The discovery that made him famous, however, was that of the fertilization of phanerogams, particularly the travel of the pollen tube through the pistil of the flower (1821). His early observations were followed by a heated controversy with the best-known botanists of the world, who for thirty years disputed Amici’s ideas. However, by making ever liner microscopic observations, he finally won over his rivals.
In 1855, when he was 69, he did his third and last trip to Paris on the occasion of the Exposition Universelle. There, his lenses, «modified in order that the plane of half of sphere could be immersed in water or in poppy seed oil, achieved a great success».

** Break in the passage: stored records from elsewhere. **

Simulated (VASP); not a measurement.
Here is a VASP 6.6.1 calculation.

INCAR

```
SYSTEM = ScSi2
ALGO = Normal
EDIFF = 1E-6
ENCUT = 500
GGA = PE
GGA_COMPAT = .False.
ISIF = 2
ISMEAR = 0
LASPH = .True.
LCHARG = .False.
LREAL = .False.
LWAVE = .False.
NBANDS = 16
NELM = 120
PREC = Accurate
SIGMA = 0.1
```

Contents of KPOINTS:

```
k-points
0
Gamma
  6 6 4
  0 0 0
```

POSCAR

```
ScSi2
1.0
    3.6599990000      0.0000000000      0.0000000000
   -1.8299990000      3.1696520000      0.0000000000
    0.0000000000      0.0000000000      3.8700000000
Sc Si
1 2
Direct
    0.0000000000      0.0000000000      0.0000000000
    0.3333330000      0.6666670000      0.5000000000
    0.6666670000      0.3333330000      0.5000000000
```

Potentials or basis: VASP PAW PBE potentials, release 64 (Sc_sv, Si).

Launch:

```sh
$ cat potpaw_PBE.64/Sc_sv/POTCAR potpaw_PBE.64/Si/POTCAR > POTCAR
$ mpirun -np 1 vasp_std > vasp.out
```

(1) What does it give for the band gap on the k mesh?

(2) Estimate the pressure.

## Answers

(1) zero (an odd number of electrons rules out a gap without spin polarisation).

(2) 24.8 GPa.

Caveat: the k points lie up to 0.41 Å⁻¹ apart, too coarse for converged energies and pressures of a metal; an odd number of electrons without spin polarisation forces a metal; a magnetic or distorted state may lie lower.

At the end of 1859, he was relieved from his role of Director of Astronomic Observatory of Royal Physics and Natural History Museum. Because of his age, this task became too heavy for him and he was titled honorary astronomy professor and person in charge of microscopic observations by the Royal Physics and Natural History Museum of Florence. His last invention, the direct vision prism to be used by the observations of stellar spectra, was done between 1857 and 1860. In 1861, he was President of the Jury Commission for IX Class, Precision Mechanics, and Physics, by the Italian Exposition held in Florence. Thanks to his works and the creation of optic instruments appreciated and imitated worldwide (in that period these were the unique exported high technology instruments from Italy) he showed how the work of scientist and instrument builder should work in synergy spurring them each other. In the same time, he gave birth to the modern tradition of Florentine optic, which thanks to the work of Giovanni Battista Donati, a collaborator of him by the Observatory (the Specola) of Royal Museum, will take to the creation of Galileo workshop in 1870.
On the 10th of April 1863, Giovanni Battista Amici died in Florence.
In his religious affiliation Amici was a Roman Catholic.
Amici was a diligent and skillful observer.
In 1806 he married Teresa Tamanini. They had three children: Vincenzo (born in 1807), Elena (born in 1808), and Valentino (born in 1810).